SCEC Award Number 14113 View PDF
Proposal Category Collaborative Proposal (Integration and Theory)
Proposal Title Estimating Fault Zone Properties From Seismic Fault Zone Trapped Noise
Investigator(s)
Name Organization
Gregor Hillers Université Joseph Fourier, Grenoble (France) Yehuda Ben-Zion University of Southern California
Other Participants
SCEC Priorities 1a, 4b, 6a SCEC Groups Seismology, FARM, USR
Report Due Date 03/15/2015 Date Report Submitted N/A
Project Abstract
We discovered a new type of seismological signature, fault zone trapped noise (Hillers et al. 2014), that extends the range of previously known ballistic fault zone waves. Analyzing data from the Calico field experiment we studied the interaction of the ambient seismic wavefield with a fault zone environment; we showed that the high-frequency wavefield in the fault differs from the field in the adjacent crust. Noise within the fault is characterized by significantly increased isotropy, which indicates that randomization of propagation directions is more efficient, and energy can be considered as trapped. We showed that conditions controlling the emergence of seismic fault zone trapped noise have less limitations compared to trapped ballistic waves. We proposed to investigate the potential of the correlation field associated with trapped noise to provide a high resolution tool for imaging the internal structure (dimensions, seismic velocity, attenuation, continuity) of fault damage zones, in analogy to properties of fault zone trapped waves (e.g., Li et al., 1990, 1994; Ben-Zion et al., 2003; Lewis et al., 2005). We construct noise correlation functions from the scattered seismic wavefield recorded by a spatially dense array with >1100 vertical-component nodes centered on the Clark segment of the San Jacinto Fault Zone southeast of Anza (BenZion et al., 2015). Based on estimates of the similarity of causal and acausal waveforms we assess the noise correlation symmetry, which is an indicator of noise wavefield isotropy. Spatial distributions of similarity and hence isotropy markers can be indicative of trapping and waveguiding structures.
Intellectual Merit Fault zone trapped noise has only recently been discovered and described. Additional analyses targeting manifestations of this signature help to assess the generality of its occurrence, and its applicability for fault zone imaging.
Broader Impacts The study constitutes a novel approach to analyze noise correlation functions constructed from data collected by a very dense array, a configuration that many regard as a blueprint for future seismological investigations. Our symmetry analysis targets systematic wavefield variations occurring in fault zone environments. Results can yield images of mechanically important waveguide units associated with low velocity fault damage zones.

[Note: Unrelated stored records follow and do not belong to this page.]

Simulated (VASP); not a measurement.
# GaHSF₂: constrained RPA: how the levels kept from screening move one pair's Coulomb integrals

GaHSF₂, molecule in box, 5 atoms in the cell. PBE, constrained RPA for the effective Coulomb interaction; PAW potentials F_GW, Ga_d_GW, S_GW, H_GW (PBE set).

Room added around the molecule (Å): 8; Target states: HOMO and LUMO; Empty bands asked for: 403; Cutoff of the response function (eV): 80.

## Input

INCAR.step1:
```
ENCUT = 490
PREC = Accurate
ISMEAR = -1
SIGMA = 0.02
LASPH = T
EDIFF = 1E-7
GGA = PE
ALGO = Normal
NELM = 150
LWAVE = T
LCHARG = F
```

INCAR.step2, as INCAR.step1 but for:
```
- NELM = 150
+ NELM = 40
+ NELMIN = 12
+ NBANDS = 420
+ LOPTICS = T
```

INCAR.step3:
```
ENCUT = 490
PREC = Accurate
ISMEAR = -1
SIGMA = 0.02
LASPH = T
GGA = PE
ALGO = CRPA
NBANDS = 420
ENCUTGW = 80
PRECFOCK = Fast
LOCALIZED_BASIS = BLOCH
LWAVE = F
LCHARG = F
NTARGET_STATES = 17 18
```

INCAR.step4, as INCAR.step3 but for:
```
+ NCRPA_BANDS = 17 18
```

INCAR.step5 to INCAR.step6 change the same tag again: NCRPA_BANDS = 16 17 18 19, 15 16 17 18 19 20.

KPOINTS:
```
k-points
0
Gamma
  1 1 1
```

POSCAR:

Exemplary Figure Figure 4. Frequency dependence (top to bottom) of the cross-correlation waveform similarity estimator based on coherent energy in the spectral domain. The x-axis corresponds to the fault-normal position of the reference station. The y-axis is the absolute distance between a correlation station pair. The z-axis is the magnitude of the estimator. At high frequencies (bottom row) low far field values indicate a propagation barrier around fault normal distance 0.2 and 0.4 km.